The conversation between Jupiter and Aegistheus reveals that they are even less free than the people they enslave. We have already seen that the rulers represent "the other," convincing their subjects to accept an image of themselves passed down from above. So long as Jupiter and Aegistheus can keep the people terrified, the people will not look within themselves and recognize their freedom. Kings and gods are forced to exert all their energy on presenting an image of themselves as "being-for-others"—as being terrible enough to frighten human beings into existence (see previous section for a discussion of "being-for-others). But the desire for order, or rather the hunger for power, drives rulers to surrender themselves entirely to the public image they cultivate. Aegistheus complains that he does not know who he is. He can only see himself reflected in the darkened souls of his subjects; he has no self aside from their fear of him. For Jupiter the problem is even more extreme. He has no choice but to maintain fear. As a god, his existence depends on the dread of his followers. Both rulers exist only as images in the minds of their subjects. They cannot give any meaning to their lives except the meaning that others give them. Their existence is dependent on the lack of freedom of their subjects. With this point explicitly laid out, Sartre once again emphasizes that all authority over others, whether political, religious, or moral, is only possible because the subjugated do not recognize their freedom. If human beings recognized that they were free, external power would no longer hold sway over them.
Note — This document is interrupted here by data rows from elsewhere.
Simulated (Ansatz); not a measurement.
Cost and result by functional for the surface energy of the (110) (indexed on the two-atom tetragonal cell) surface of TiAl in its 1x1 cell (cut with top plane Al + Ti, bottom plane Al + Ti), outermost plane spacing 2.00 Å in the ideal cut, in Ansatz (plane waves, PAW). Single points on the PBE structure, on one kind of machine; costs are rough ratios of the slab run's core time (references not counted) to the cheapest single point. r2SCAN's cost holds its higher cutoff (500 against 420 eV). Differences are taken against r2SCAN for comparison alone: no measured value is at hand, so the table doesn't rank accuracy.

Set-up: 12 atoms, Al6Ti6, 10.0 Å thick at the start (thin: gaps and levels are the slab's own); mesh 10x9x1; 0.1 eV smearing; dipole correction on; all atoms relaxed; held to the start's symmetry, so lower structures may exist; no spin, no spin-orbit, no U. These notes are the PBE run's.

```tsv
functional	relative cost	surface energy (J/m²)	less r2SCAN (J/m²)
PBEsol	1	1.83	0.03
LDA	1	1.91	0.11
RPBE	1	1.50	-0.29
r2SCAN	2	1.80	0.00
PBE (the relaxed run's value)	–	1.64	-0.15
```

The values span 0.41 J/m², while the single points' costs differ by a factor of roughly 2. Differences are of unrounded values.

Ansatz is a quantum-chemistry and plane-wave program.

The limit of Jupiter's power of intimidation is emphasized when he flashes lightning in front of Aegistheus. Jupiter lacks the ability to force Aegistheus to carry out his orders. His only option is to convince Aegistheus through intimidation, just as Aegistheus had attempted to refute Electra through threats. But Aegistheus has ruled for too long, and Jupiter's threats do not scare him. In the end, the god is forced to reason with the ruler, begging him to stop Orestes. It is only at the end, when Jupiter finally manages to appeal to the king's love of order, that he manages to squeeze out a grudging agreement, which Aegistheus promptly ignores as soon as Jupiter departs. Jupiter has no power over human beings. He can only manipulate nature, or being-in- itself. Faced with the human being-for-itself, Jupiter is lost. He tells Aegistheus that the gods have no power over those who have recognized their freedom. Free human beings can only be restrained physically, by other human beings. Moral force no longer has any power over them.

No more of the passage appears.